So, You Wanna Be The Performance King?

Published on

The year is 2005 and AMD has the desktop performance crown. Intel needs to make a move to gain back ground. Their current Core series CPUs aren’t cutting it against the Athlon64 x2 series from AMD. Work is taking place behind closed doors to perfect the Core2 microarchitecture. With any advancement in performance you’d hope it would come without any implications in other areas but you’d be mistaken. If you haven’t educated yourself on the Spectre and Meltdown exploits then do so now.

There are those who speculate that this recent bug might have something to do with spy agencies colluding with Intel in order to steal data or something. That’s cute to think but my bets are on the performance theory. There are a number of errata back in the Core2 era that are very similar to this exploit and might be the same.

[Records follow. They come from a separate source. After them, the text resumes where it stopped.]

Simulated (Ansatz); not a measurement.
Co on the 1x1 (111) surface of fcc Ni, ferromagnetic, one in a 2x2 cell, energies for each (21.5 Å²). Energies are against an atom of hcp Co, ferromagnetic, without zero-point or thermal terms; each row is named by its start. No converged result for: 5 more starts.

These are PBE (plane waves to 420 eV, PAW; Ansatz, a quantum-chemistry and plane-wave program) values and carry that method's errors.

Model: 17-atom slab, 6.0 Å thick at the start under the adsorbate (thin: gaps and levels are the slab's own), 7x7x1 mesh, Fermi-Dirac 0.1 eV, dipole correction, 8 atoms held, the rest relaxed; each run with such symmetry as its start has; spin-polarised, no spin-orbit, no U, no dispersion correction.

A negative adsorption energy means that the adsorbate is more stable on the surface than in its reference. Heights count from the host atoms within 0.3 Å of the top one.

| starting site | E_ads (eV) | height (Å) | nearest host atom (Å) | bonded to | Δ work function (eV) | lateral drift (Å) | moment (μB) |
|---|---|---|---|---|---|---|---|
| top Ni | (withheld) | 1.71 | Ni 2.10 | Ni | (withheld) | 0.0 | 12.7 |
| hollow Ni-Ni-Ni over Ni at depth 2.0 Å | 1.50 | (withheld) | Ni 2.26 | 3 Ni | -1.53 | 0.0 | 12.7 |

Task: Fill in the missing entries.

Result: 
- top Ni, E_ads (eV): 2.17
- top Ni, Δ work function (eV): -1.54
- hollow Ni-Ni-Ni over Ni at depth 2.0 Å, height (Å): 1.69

AI18. Writing Shared Unaligned Data that Crosses a Cache Line without Proper Semaphores or Barriers May Expose a Memory Ordering Issue

Problem: Software which is written so that multiple agents can modify the same shared unaligned memory location at the same time may experience a memory ordering issue if multiple loads access this shared data shortly thereafter.

Exposure to this problem requires the use of a data write which spans a cache line boundary.

Implication: This erratum may cause loads to be observed out of order. Intel has not observed this erratum with any commercially available software or system.

Workaround: Software should ensure at least one of the following is true when modifying shared data by multiple agents:

  • The shared data is aligned

  • Proper semaphores or barriers are used in order to prevent concurrent data accesses.

Status: For the steppings affected, see the Summary Tables of Changes. 

AI59. REP MOVS/STOS Executing with Fast Strings Enabled and Crossing Page Boundaries with Inconsistent Memory Types may use an Incorrect Data Size or Lead to Memory-Ordering Violations.

Problem: Under certain conditions as described in the Software Developers Manual section “Out-of-Order Stores For String Operations in Pentium 4, Intel Xeon, and P6 Family Processors” the processor performs REP MOVS or REP STOS as fast strings. Due to this erratum fast string REP MOVS/REP STOS instructions that cross page boundaries from WB/WC memory types to UC/WP/WT memory types, may start using an incorrect data size or may observe memory ordering violations.

Implication: Upon crossing the page boundary the following may occur, dependent on the new page memory type:

  • UC the data size of each write will now always be 8 bytes, as opposed to the
original data size.
  • WP the data size of each write will now always be 8 bytes, as opposed to the
original data size and there may be a memory ordering violation.
  • WT there may be a memory ordering violation.

Workaround: Software should avoid crossing page boundaries from WB or WC memory type to UC, WP or WT memory type within a single REP MOVS or REP STOS instruction that will execute with fast strings enabled.

Status: For the steppings affected, see the Summary Tables of Changes.

To further elaborate let’s again go back to before the Core2 launch.

AMD had the Athlon 64 x2 line and was kicking ass.

Performance from Intel wasn’t always 100% on top of the charts and that’s no good. Something was brewing at Intel and that thing was their cache performance. If Intel could predict code branches more effectively and use cache lines with a little less strict sense they could eek out that performance they needed. If security might be compromised a good way to misinform the public would be to tell programmers that they just need to change the way they do things from here on in. Maybe no one will look?

Cache performance has always been a thing that I praise Intel for. I’m very sure without that certain things wouldn’t be so performant when in comparison to AMD and Zen. People always use the term “Microarchitecture” improvements and never really expand on what that means. Maybe we get more special instructions or cores or “its just faster”. But back in the day this improvement I’m about to show you is pretty unreal.

YAY back on top of the charts! But wait, what is this?

HOW MANY BUGS? Oh, but its way faster right? Yeah? Ok cool. Faster is great! But… bugs… exploits… and an underlying teaching of an industry of programmers to change how they operate. Intel has historically used their position to be a bully and use not so prudent methods of design in order to achieve performance that is unmatched.

How does AMD get away from this unscathed? They’ve been the good naive kid at school that isn’t cheating or drinking or doing drugs.


There is another company that got wise to this and that is Qualcomm and their new Snapdragon 845 which has enhanced branch prediction and I assume it also doesn’t waste clock cycles on all this security checking nonsense. As you know, to be king you must gain performance at all costs.